Strange article. It seems to imply that air-conditioners and heat-pumps are two different animals. But all air-conditioners are just heat-pumps. They just work one-way only. For a few extra bucks, the so-called 'heat-pump' merely has the capability to direct the hot and cold air-flows in the opposite direction.

(In other words, if you took that window-installed air-conditioner and reinstalled it to face the other way in autumn, it would blow the cold air outside in Winter and the hot-air inside.)


In some countries (Australia), heat pumps are often called Reverse-Cycle Air Conditioners. Some newish (last 25 years or so) houses have no other form of heating.
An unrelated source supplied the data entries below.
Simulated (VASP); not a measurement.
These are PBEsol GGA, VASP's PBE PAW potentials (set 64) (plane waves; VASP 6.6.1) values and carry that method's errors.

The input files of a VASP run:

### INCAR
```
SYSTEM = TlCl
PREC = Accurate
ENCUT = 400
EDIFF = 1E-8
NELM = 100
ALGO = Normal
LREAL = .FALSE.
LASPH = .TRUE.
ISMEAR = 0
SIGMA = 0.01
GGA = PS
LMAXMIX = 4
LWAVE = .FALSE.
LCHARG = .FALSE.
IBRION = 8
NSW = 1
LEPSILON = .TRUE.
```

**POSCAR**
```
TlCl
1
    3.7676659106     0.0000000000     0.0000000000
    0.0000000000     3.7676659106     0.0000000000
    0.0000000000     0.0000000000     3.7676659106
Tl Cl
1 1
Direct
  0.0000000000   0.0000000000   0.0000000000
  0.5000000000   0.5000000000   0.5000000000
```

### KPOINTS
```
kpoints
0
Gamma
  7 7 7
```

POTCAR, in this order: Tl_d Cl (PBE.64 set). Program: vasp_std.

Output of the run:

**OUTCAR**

In other words, reverse the cycle, and instead of the air-conditioner pushing cold air into the room and warm air outside, it will push warm air into the room and cold air outside.


This video is a great explainer on heat pumps [1]. The TL;DR is that they are essentially nothing more than air conditioners that run in the opposite direction. Plus, a heat pump and an air conditioner can be combined into a single system.

1: https://youtu.be/7J52mDjZzto


This. Heat pumps are just AC run backwards, and it doesn't take much to make an AC able to run in both directions. The only thing is if you need a lot more heating than you need cooling you may need a larger system. But because they're new a different, as well as in demand, you get price gouging on installation compared to an AC in a lot of places.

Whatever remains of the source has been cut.